ContactBy Melanie Typaldos
The idea of an intelligent testbench has long been of interest in functional processor verification, although it has always seemed to fall short of expectations when it comes down to just what degree of “intelligence” is really involved. Throughout this document, we will present the argument that a sophisticated, well-evolved, dynamic random test generator, when used as part of a complete verification plan, can be of more value than marketing-driven intelligent verification products.
Defining Intelligent Testbench
An accurate definition of “intelligent testbench” is difficult to find, so let’s begin with that offered by Wikipedia. The intelligent testbench is described as something that “uses information derived from the design and existing test description to automatically update the test description to target design functionality not verified, or covered by the existing tests”[1]. This implies that a feedback loop exists which is capable of creating new test sequences based on what has and has not yet been tested. Other than this closed loop system, the concept is very similar to that of a random test generator.

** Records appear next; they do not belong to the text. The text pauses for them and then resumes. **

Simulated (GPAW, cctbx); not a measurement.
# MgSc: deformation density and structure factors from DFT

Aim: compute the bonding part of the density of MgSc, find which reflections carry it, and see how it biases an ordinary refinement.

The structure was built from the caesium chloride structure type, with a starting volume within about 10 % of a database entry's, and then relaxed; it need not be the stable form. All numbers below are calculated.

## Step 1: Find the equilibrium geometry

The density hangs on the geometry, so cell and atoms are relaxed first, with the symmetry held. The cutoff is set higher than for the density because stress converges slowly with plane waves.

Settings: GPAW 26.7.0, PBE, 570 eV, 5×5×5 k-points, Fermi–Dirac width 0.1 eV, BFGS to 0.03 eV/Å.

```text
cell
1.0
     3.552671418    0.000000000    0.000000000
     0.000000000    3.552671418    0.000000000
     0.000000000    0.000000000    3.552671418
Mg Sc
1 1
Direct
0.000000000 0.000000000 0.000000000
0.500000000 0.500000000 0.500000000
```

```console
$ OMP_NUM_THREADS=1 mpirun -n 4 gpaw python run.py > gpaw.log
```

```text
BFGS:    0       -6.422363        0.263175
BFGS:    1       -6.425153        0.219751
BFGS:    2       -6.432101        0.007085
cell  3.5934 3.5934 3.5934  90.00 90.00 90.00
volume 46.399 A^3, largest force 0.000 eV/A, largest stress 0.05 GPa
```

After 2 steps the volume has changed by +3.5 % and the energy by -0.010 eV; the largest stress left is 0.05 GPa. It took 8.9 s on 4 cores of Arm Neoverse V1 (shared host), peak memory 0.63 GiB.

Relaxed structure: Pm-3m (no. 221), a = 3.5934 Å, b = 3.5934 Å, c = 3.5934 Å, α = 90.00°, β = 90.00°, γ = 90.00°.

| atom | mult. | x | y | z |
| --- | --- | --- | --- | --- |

Not all Test Generators are Created Equally
I remember at one time, we were speaking with a potential client who said something along the lines of “I don’t know why you people want so much money for this RAVEN thing. I can just get a co-op to write one in a week.” He wasn’t wrong in his assumption that a relatively unskilled engineer could conceivably write a generator in a short amount of time. However, the old adage remains that you get what you pay for. A generator of this sort would be incapable of effectively verifying a design of any complexity whatsoever. This is analogous to running every instruction followed by every other instruction and calling verification complete. There are no standard methodologies for constructing test generators, and each one will have different methods for achieving randomness, different capabilities in pipeline exploration, varying abilities in multi-processor testing, etc.
Functional Coverage
Many intelligent testbench products claim to automatically create test sequences based on pre-designated coverage points. However, the belief that hitting every coverage point means that your design is verified is a big mistake. By the very fact that coverage points are singular points in a vast space, they cannot cover the entire design. Engineers can work hundreds of hours writing more coverage points, but it will never be enough to completely verify the design. Because of this, our test generator uses templates (created by engineers) that automatically create sequences to hit not only the coverage point, but also other behaviors around that point.
Figure 1. Abbreviated Flow of Randomness
Random Stimulus Compared to Feedback Looping
RAVEN is very good at what it does; it is designed to hit both simple and complex behaviors randomly with little direction from human users. For instance, if we’re looking at instruction A followed by instruction B with operands X, Y and Z, then we’re going to hit that randomly with ease. Constrained-random templates can replace 95-98% of all directed test sequences. It’s only a matter of time and simulation power applied before we randomly hit all of these simple scenarios and many of the complex ones as well.
The whole point here is that coverage points that are easy to direct (i.e. via feedback), will have already been covered by virtue of random testing. Highly complex behaviors and difficult-to-reach corner cases require a significant degree of architectural knowledge, and they are too difficult and too architecturally dependent to effectively be covered by a piece of software. If an effective feedback loop could be done with good logic or programming skills, we would have already done it.
“At a recent ASIC verification panel discussion at DesignCon, a question was asked about intelligent testbenches — something promised for a long time but not really delivered by the EDA companies. One of the panel members from a design company responded, and said that if you ever tell his engineers that his testbenches are not intelligent then he would be very upset. I am sorry but I have to break the news to him. Testbenches are dumb!” – Brian Bailey [2]
The Promise of Eliminating Redundant Testing
Eliminating “redundant testing” via software is a dangerous thing to do. Suppose that we have two similar sequences of 20 instructions, but the second test has one instruction that is different. Are those tests redundant? They seem like it, and they have a lot in common. But depending on what those instructions are, what registers they use, what the pipeline looks like and whether they took exceptions, that one instruction can be the one that makes the difference. So it’s dangerous for a piece of software to make the supposition that this test is redundant. It could very well be that this next instruction could be the one that reveals an error.
When I was working at a major processor company several years ago, we found a case in silicon where the processor would hang for seemingly no reason. What we found was that an illegal access to a register was causing the error approximately 1000 instructions before the hang would occur. This taught me that sometimes even the designer is not aware of the conditions that can lead to a bug. Designers may know their own block, but the interactions between the blocks can be very complex, and oftentimes this can be confusing even for experienced engineers. So I think that it’s really dangerous to assume that you can get rid of redundant tests in this manner.
But this is not to say that ineffective tests should be continually simulated. Test templates should remain in the suite only as long as they continue to uncover errors. When it no longer seems like it’s finding bugs, that template should be archived and replaced by another. But having a piece of software decide that for you is not a good thing.